AMP leads, others will follow
AMP has stepped up to the challenge and is going to test retail investor demand for a listed corporate bond - and should be well rewarded for doing so. The coupon has been set at a level that will attract a lot of interest from mums and dads, struggling with bank term deposit rates, and the success of this retail corporate bond issue should attract more retail bond issuance from the corporate sector.
The financial services group has clearly observed the success of the retail corporate bond market in New Zealand and for its inaugural $300 million subordinated debt raising, it is opening the issue to investors in both New Zealand and Australia.
AMP has said it will accept "more or less" than $300 million, which is just as well because retail demand in New Zealand is likely to exceed $300 million alone - see below for details on the success of the Contact Energy retail bond.
AMP was also, no doubt, encouraged by the retail investor demand for Westpac's recently launched SPS II hybrid security issue, which was upsized to $700 million from $500 million, the week before last. But the AMP Notes, as AMP's retail bonds have been named, are a "plain vanilla" and extremely rare debt security in the Australian market.

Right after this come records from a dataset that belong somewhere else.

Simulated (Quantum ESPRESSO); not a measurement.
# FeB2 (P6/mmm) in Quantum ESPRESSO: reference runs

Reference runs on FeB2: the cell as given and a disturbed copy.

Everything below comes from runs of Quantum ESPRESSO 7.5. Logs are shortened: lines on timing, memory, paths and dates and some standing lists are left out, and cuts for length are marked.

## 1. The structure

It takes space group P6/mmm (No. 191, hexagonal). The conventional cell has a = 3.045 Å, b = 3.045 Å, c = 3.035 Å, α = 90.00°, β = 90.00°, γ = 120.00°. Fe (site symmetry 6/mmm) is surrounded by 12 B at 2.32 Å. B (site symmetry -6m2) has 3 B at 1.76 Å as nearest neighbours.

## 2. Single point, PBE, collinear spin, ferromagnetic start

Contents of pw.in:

Australian retail investors have had little opportunity in the past to buy corporate bonds being largely limited to hybrid security issues, which combine features of both debt and equity. A high coupon is paid but it may be paid on an after tax basis with franking credits attached. The debt is deeply subordinated, ranking usually just above shareholders and behind most other creditors. Coupons can be deferred without accumulating and the return of principal invested is typically in the form of shares in the issuer.
AMP Notes will pay non-deferrable coupons on a pre-tax basis, maximising cash flow to the bondholder, and principal is repaid at maturity in cash. The AMP Notes are a subordinated debt security but not as deeply subordinated as a hybrid security.
New Zealanders are familiar with subordinated bonds or capital notes as they are known there. Just last month, unrated Fletcher Building issued NZ$132 million of capital notes with five and seven year maturities and a 9 per cent coupon. New Zealand Post is about to launch a NZ$200 million capital note issue.
The rating agencies deal with the issue of subordination through the notching applied to the credit ratings assigned to specific debt securities. For example: Westpac has a senior unsecured credit rating of 'AA' from S&P, the SPS II notes are rated two notches lower at 'A+'; AMP is rated 'A' by S&P and the AMP Notes are rated only one notch lower at 'A-' because the AMP notes are not as deeply subordinated.
The AMP Notes have a ten year term to maturity but are callable after year five. AMP will have an incentive to call the notes at the end of year five as the credit margin applied over the reference rate for coupon payments will double and also the capital benefit AMP derives from the notes diminishes after that time.
The notes will pay a credit margin set at 4.25 per cent to 4.75 per cent over the bank bill rate for the Australian bonds and over the five year swap rate for the New Zealand bonds. At this level the notes would have yielded between 7.5 per cent and 8 per cent on the Australian notes and between 8.4 per cent and 8.9 per cent on the New Zealand notes, at the time of announcement of the issue.
Only last month AMP issued $100 million of senior unsecured five year bonds, guaranteed by the Australian government. AMP paid a margin of 107 basis points over the five year swap rate on those bonds and after allowing for the 100 bps guarantee fee that AMP pays to the government, the credit margin on the five year senior debt is 207 bps.
AMP Notes are offering a further 218 bps-268 bps to compensate for the risks associated with subordination. This is in line with the additional spread that Westpac offered on its SPS II notes and should ensure strong demand from retail investors. (Westpac is more highly rated but the SPS II notes are more deeply subordinated.)